The next street name change also never occurred. The new name for the many sections of streets would be Chase. It was to include the first alley west of Bloomington Street from Washington Street to White River, Inwood Street from White River to Michigan Street, Kane Street from Michigan to Walnut Street and Dexter Street from 18th to 22nd Streets. I am not sure about the alley, but I believe it went away when White River Parkway was bent to connect to Washington Street outside the new Indianapolis Zoo. Inwood and Kane Streets are long gone, buried under IUPUI concrete. Dexter Street still exists.

Another large number of segments that would be proposed to become one name was Blake Street. At the time, Blake Street existed from the White River end of Washington Avenue (the original path of the National Road and location of the National Road covered bridge over White River until 1904) north to Pratt Street northeast of Indiana Avenue. Dett Street at Southern Avenue, Brooks Street from 10th to 13th Street, Isabella Street from Myrtis to Udell, Fairview Terrace from Haughey Avenue and 44th Street, and Crown Street from 44th to 45th Street were all included in this change. Dett Street no longer exists…but did at the White River end of Southern Avenue west of Meridian Street. The original Blake Street still exists, in sections. It runs through the IUPUI campus today. Brooks Street still exists. Isabella Street would become Franklin Place. The last two sections are near Butler University. Fairview Place still exists to 43rd Street. Crown Street is between 43rd and 44th Street. I would bet that the street numbers were wrong in the proposal, and that 44th was meant to be 43rd, and 45th was meant to be 44th.

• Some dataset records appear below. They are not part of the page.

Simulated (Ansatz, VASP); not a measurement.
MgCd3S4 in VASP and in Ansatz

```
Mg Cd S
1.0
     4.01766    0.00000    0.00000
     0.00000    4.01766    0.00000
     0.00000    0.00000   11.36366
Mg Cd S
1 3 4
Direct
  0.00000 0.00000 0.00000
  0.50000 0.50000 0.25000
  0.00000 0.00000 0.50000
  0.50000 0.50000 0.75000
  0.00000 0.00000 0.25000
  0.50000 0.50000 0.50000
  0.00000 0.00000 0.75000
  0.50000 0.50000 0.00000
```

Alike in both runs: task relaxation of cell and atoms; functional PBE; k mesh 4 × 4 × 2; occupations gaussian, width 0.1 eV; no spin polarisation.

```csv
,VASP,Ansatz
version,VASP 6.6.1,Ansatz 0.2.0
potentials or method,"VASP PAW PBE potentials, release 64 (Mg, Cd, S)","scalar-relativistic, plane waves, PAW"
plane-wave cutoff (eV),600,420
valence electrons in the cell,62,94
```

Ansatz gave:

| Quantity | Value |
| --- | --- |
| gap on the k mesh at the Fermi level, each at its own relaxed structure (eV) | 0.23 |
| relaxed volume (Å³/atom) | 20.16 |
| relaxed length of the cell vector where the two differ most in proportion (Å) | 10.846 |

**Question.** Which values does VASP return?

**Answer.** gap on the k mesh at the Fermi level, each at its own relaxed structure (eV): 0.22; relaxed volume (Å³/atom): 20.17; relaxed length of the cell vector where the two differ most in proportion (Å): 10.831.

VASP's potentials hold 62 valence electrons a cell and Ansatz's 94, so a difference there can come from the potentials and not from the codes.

Thomas Street between Brookville Road and English Avenue, Mineral Street from 10th to 19th Streets and Brightwood’s Foundry Street would actually be changed…but not immediately due to this proposal. Those streets would be changed to the name that the street along that line had between Washington Street and 10th Street – Denny Street.

There are still more on the list. As the Indianapolis News mentioned in the last paragraph of the story: “These ordinances are a part of about five hundred contemplated changes in street names. It is Copeland’s plan to give a common name to several streets of different names on the same line. The plan has been approved by postoffice authorities.”

1912 Proposed Indianapolis Street Name Changes, Part 1

I have been covering Indianapolis street name changes for the past couple of days. It seems that almost every decade along the way had some major changes. I covered a major change with the annexation of the town Irvington and the Tuxedo neighborhood last Friday (Tarkington Street? Not so fast. ITH Blog, 18 December 2020). Today, I want to move into the 1910’s to see what I can find and share.

And it starts in 1912 with a very large proposed change. Most of these never made the maps of Indianapolis in an official way. Councilman Copeland introduced an ordinance that would make a ton of street name changes in the city. These were all submitted to the city council on 4 March 1912.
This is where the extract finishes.